US military sees looming China threat to satellites
2007-08-15


Graphic illustrating China's anti-satellite capabilities after Beijing admitted carrying out a satellite destruction test. The United States has said it is reevaluating possible space cooperation with China, including joint moon exploration, following Beijing's recent anti-satellite weapon test.
Event
2007 China Anti-satellite Test
China-U.S. Military Relations
China may be just three years away from being able to disrupt US military satellites in a regional conflict, a senior US military leader said Tuesday, citing a recent anti-satellite test and other advances.

The warning came amid calls at a conference in Huntsville, Alabama for intensified efforts to ensure US "space superiority" in the wake of China's shoot-down January 11 of one of its own satellites with a ballistic missile.

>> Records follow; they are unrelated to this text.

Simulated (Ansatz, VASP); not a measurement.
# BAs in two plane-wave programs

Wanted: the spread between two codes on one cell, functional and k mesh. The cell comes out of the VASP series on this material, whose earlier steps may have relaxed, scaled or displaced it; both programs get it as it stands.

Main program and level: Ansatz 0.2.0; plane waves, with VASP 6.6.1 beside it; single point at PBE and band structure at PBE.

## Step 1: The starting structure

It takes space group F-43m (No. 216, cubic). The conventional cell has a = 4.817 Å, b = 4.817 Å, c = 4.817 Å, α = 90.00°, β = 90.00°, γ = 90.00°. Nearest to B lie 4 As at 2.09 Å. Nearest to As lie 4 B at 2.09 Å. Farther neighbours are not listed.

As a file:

"It is not inconceivable that within about three years we can be challenged at a near peer level in a region," said Lieutenant General Kevin Campbell, head of the US Army's Space and Missile Defense Command.

"That means taking out a number of communications capabilities over a theater of war," he added in a speech to defense contractors.

Campbell later told reporters that while a number of countries have some capabilities to interfere with satellite communications, China is the one he is most worried about.

He said its anti-satellite test in January was a clear demonstration of its ability to destroy an orbiting satellite.

But China also is developing satellite jamming capabilities and has made advances in computer network attack skills that point to a comprehensive approach to denying the US military access to space in a conflict, he said.

"It starts to add up that they'll have multi-dimensional capabilities to attack various systems that are in orbit today," he said.

"A lot of countries have pieces of what I've described, but I would say I'm more concerned about China than any of them," he said.

Taiwan is widely considered the likeliest US-China flashpoint, and some analysts believe Beijing is developing anti-satellite capabilities to "blind" the US military in the first days of a conflict.

Satellites are vital to US military operations, enabling the flow of torrents of communications, imagery, and navigational data for the kind of high-tech precision warfare that has been a US trademark since the 1991 Gulf War.

But US reliance on satellites for myriad civilian as well as military uses also has created vulnerabilities that though long understood had not taken concrete form until the Chinese test.

Campbell said it has spurred the military to think about how to counter the threat, including ways to track and surveil objects in space to know what they are up to.

He said his command has devised a "space alert" system patterned on "air alerts" that would key the military's responses to a threat to a friendly satellite.

The military also is thinking about offensive counter-measures, he said.

"I'm not free to talk about specifics, but the bottom line is we're thinking about and taking steps to ensure we have a capability... that shows we have freedom of action in space," he said.

US-Chinese military competition raises the prospect of an arms race in space, something the Soviet Union and the United States generally refrained from in the Cold War.

But US military leaders suggest that, like it or not, they are engaged in a struggle for space superiority.

"If they take over our asymmetric advantage in space, we go from an information age war machine to an industrial war machine," said Lieutenant General Michael Hamel, head of the air force's space command.

"We know that shifting that balance, the edge will go to the adversary," he said at the conference here.

Hamel called the January test "another wake-up call" and drew a comparison to the Soviet Union's launch of Sputnik in the 1950s, which set off a US-Soviet space race.

"Space superiority is not just an interesting phrase, not just an interesting collection of programs, but it becomes an overarching concept for success on the battlefield," he said.

He said the notion of establishing "guaranteed space superiority in all future conflicts as well as in peacetime" needed to permeate everything the US military does.

"One does not have to get caught up in arguments over whether or not to weaponize space, or whether this becomes an arms race," he said. "It is simply irresponsible for us not to plan for, and to think about and to assure that we can have freedom of action."